South Scotland

River Esk angling compromise considered

Generic female salmon
Image caption A compromise deal could now be considered on the River Esk north of the border

An anomaly in cross-border fishing rights which has long angered politicians, anglers and landowners in Scotland may be about to be resolved.

Two anglers recently became the first to be convicted of fishing on the River Esk in Scotland without a rod licence from England's Environment Agency (EA).

It is responsible for the Border Esk in a deal which sees Scots officers patrol the River Tweed south of the border.

However, the EA has now confirmed it is looking to reach a compromise deal.

The EA was granted powers to enforce licensing on the Border Esk catchment under the Salmon and Freshwater Fisheries Act 1975.

But it only began enforcing its right in 2005 on the stated grounds that it wanted to treat all anglers fishing the river on both sides of the border "equitably" and raise money for the regulation of the fishery in Scotland.

That move proved unpopular in Scotland, where all other rivers are subject to a levy placed on fisheries' owners. That levy is paid to the relevant district fisheries boards and normally passed on to anglers as part of a permit charge.

Matters came to a head this month when two anglers from Newcastleton became the first in Scotland to be successfully prosecuted for fishing without an English rod licence.

The pair escaped any punishment at Jedburgh Sheriff Court after Sheriff Kevin Drummond said there was scope to resolve the issue within current legislation without the need to change the law.

On Tuesday, the EA, which has handled 12 Scottish cases since 2005 - nine of which ended in a warning letter, with one case pending - suggested it was prepared to reach a compromise and end the current rod licensing arrangements.

A spokeswoman said: "We can and would issue a general licence to fisheries on the Scottish part of the Esk provided all legal, financial and administrative requirements can be met.

"We are currently exploring the possibility of issuing of a general licence with the fisheries' interests on the Scottish part of the Esk."

The comments were welcomed by David Mundell, Conservative MP for Dumfriesshire, Clydesdale and Tweeddale, who has long campaigned to end the rod licensing anomaly in Scotland.
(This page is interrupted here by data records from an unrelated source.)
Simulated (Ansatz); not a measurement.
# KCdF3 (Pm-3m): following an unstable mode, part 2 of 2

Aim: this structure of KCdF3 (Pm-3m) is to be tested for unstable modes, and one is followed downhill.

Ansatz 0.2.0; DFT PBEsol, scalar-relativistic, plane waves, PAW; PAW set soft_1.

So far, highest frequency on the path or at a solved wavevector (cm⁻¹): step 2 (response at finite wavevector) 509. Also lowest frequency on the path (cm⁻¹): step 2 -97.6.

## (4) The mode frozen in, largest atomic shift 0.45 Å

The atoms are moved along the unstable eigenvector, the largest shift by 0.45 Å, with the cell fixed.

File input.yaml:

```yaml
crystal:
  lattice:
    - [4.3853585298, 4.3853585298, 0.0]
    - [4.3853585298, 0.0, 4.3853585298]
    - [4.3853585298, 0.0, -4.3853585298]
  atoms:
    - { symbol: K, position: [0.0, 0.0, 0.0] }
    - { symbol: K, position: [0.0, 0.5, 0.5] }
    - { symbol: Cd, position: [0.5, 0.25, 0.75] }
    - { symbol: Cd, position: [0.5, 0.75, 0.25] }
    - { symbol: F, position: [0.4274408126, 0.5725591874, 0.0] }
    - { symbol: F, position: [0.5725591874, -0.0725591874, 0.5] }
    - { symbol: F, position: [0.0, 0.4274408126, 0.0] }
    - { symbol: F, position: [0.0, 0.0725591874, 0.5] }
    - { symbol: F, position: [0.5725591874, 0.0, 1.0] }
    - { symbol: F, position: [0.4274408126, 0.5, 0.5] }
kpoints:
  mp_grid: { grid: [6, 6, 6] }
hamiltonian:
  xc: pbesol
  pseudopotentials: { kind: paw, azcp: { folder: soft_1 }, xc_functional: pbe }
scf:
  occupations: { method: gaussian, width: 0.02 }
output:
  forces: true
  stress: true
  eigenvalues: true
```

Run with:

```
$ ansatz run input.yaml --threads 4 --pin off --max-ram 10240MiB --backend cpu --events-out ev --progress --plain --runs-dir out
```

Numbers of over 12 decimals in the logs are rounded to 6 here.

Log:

He said: "I have been so disappointed about the length of time it has taken to get to this point.

"Everyone wants a solution to this but ultimately it lies in the hands of the Environment Agency if they are willing to complete the journey they have started and agree a general licence in terms that are acceptable to fishing interests in Eskdale and Liddesdale."

News of the EA's move is likely to be welcomed by Buccleuch Estates, which holds land rights on the Border Esk.

Speaking before the agency's statement, an estate spokesman said it was hoping for "common sense to prevail".

He said that since the EA had started enforcing the use of licences people had stopped fishing and that had had a "detrimental effect on local businesses".

'UK matter'

The Association of Salmon Fishery Boards said that due to the "contentious nature" of rod licences many Scots anglers would have felt sympathy for the two men who were prosecuted.

However, it stressed that the law as it stood was quite clear but suggested the Scottish government should enter into a discussion about the case and its implications.

The Scottish government said it supported a catchment-wide approach to the management of salmon and freshwater fisheries in consultation with owners of fishing rights and all interested parties.

"Change to the Environment Act 1995 and the Salmon and Freshwater Fisheries Act 1975 applying to the Border Esk would be a matter for the UK Parliament," a spokesman added.